Maxwell's Equations - Gauss's Electric Field Law

By Steven McFadyen on September 4th, 2013

Gauss's Electrical law defines the relation between charge ("Positive" & "Negative") and the electric field. The law was initially formulated by Carl Friedrich Gauss in 1835.

In Gauss's law, the electric field is the electrostatic field. The law shows how the electrostatic field behaves and varies depending on the charge distribution within it. More formally it relates the electric flux [the electric field flowing from positive to negative charges] passing through a closed surface to the charge contained within the surface.

The electric field flux passing through a closed surface is proportional to the charged contained within that surface

At this stage, if you have not read our Maxwell's Equations Introduction post; it is worth reading. The post is relatively short, but it does give an overview of Maxwell's Equations and puts them into context.

Gauss's Electric Field Law - Integral Form

In integral form, we write Gauss's Electric Field Law as:

$\oint_S {\vec E \cdot \hat n\,da} = \frac{{{q_{enc}}}}{{{\varepsilon _0}}}$ - integral Form

The first term tells us to take the surface integral of the dot product between electric vector (E in V/m) and a unit vector (n) normal to the surface. The dot product gives the electrical field normal to the surface and the integral the total electric flux ( ${\Phi _E}$ ) passing through the surface.
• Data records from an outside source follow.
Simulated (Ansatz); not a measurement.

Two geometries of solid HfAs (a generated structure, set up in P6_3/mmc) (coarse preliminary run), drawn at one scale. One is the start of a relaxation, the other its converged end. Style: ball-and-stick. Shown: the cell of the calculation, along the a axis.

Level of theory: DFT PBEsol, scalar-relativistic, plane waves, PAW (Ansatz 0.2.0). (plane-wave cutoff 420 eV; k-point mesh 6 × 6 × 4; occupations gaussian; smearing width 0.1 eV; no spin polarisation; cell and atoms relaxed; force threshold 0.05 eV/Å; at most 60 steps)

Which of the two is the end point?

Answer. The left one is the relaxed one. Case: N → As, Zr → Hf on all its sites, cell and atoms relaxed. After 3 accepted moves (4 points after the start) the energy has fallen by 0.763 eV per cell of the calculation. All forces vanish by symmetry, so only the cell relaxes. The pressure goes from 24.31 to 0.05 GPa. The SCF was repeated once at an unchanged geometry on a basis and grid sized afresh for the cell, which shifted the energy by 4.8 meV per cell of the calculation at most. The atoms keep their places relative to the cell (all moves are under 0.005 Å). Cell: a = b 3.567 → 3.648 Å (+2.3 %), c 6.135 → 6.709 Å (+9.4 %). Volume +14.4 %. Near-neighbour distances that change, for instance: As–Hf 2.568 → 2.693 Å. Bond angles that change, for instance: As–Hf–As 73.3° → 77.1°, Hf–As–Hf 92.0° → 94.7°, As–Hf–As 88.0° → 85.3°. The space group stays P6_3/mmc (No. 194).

The second term is the net charge (q in Coulombs) enclosed within the surface (divided by a constant of proportionality 1/ε0).

Together both these terms define the law in mathematical concepts.

By knowing an electric flux distribution through a surface, we can find the charge contained by the surface. Conversely knowing the charge contained within a surface, the electric flux passing through the surface can be determined.

Electric Field and Electric Flux

Electric fields are generated by charged particles (and varying magnetic fields). In a physical sense, it describes the force which would be exerted on a charged particle within the field. An electric field is a vector acting in the direction of any force on a charged particle. The magnitude of an electric field is expressed in newtons per coulomb, which is equivalent to volts per metre.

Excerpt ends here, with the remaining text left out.